This is a guest post by Bianca from Study-Up, a blog about studying (in Dutch!). Bianca is an educator who teaches high school students.

Everybody has had that moment were they have to make a multiple choice test and all you can do was guess. The beauty of a multiple choice test is that guessing is actually a pretty good way to get a good result (of course learning works better but sometimes you just have got better things to do). These tests are made by humans after allĀ and we all know that humans are easy to predict. If you follow a few simple rules you should be able to make a multiple choice test succesfull without studying!

  1. Read the questions and instructions before you start: This is really a important part of making any type of test. You will never forget this step once you’ve made a big mistake because you didn’t do it. A good example that I often use is the following: You have to make a history test (not multiple choice) and you’ve got 3 hours to make it. You studied the material really good so you quickly begin to write. After 2 hours (and a lot of writing) you are done and you feel as if you knew everything. When you quikly read the instructions just to make sure you didn’t miss anything you find out that every question had to be answered on a different piece of paper. This sucks, if you’ve only read the instructions first!
  2. First make the questions you already know: Even if you haven’t learned there is a chance that you already knew a few questions. You should always begin with these, because it would be a shame if you don’t have time for them anymore at the end.

And now the rules you have to follow for all the other questions you think you don’t know. Unless you get -1 point for every wrong answer you should answer all of them. Never forget that you know more than you know!

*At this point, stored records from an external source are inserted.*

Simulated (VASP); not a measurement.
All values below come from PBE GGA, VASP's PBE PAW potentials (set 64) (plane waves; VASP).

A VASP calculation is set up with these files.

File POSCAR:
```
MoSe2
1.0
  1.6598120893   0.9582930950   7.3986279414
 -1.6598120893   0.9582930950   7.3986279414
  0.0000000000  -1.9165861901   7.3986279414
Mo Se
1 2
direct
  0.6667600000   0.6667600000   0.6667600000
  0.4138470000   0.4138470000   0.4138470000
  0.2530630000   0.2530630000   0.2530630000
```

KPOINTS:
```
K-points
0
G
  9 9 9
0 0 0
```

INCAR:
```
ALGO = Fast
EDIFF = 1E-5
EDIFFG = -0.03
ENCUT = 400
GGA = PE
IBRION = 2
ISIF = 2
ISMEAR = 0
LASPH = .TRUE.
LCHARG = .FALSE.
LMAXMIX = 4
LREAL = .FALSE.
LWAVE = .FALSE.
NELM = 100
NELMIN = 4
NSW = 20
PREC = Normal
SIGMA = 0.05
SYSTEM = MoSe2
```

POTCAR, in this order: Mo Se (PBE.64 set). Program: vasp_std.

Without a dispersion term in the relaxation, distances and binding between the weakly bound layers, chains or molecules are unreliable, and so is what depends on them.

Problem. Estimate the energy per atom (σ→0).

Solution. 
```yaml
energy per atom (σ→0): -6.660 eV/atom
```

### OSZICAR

  1. Cross out the wrong answers: Usually there is 1 answer that is so obviously wrong you shouldn’t even bother to think it over. Don’t doubt yourself just cross it away immediately.
  2. When there are opposite answers; one of them is true: Often if there are 2 answers that are competly opposite one of them will be true. So now you’ve got a 50-50 chance of picking the right one.
  3. The longer answer is good: It takes more words to describe the good answer than it does to describe the wrong answer (remember: this is one of the last rules you have to use; so only if no other rule can be used)
  4. Mark answers that contain ” none of the above” or “all of the above”: there are 2 reasons why this answers could be there: 1; They couldn’t think of any more wrong answers, or 2; its the right answer. Mostly you can see that some answers could be right so of course you then pick “all of the above”. If you really haven’t got a clue I suggest you pick “all of the above” or “none of the above”. Running out of wrong answers seems quite unlikly.
  5. Save the question for later: If you have absolutely know idea what the question is even about, just leave it for later. Sometimes they give away the answer in questions yet to come. Of course this is a very dumb mistake so in very important tests your chance of reading the right answer in a next question is little. But just remember that these tests are made by humans, and humans make mistakes.
  6. Pick anwers that sound as if your teacher said them: If your teacher uses the word “naturally” a lot and this word is in one of the answers then chances are big that this is the right answer. (of course you do need a test that your teacher made himself)

If you have learned for your test and you think you know the right answers, BUT according to these rules you should pick a different answer; then don’t. These rules are and will be just a way to gamble better. It’s better to trust yourself than these rules!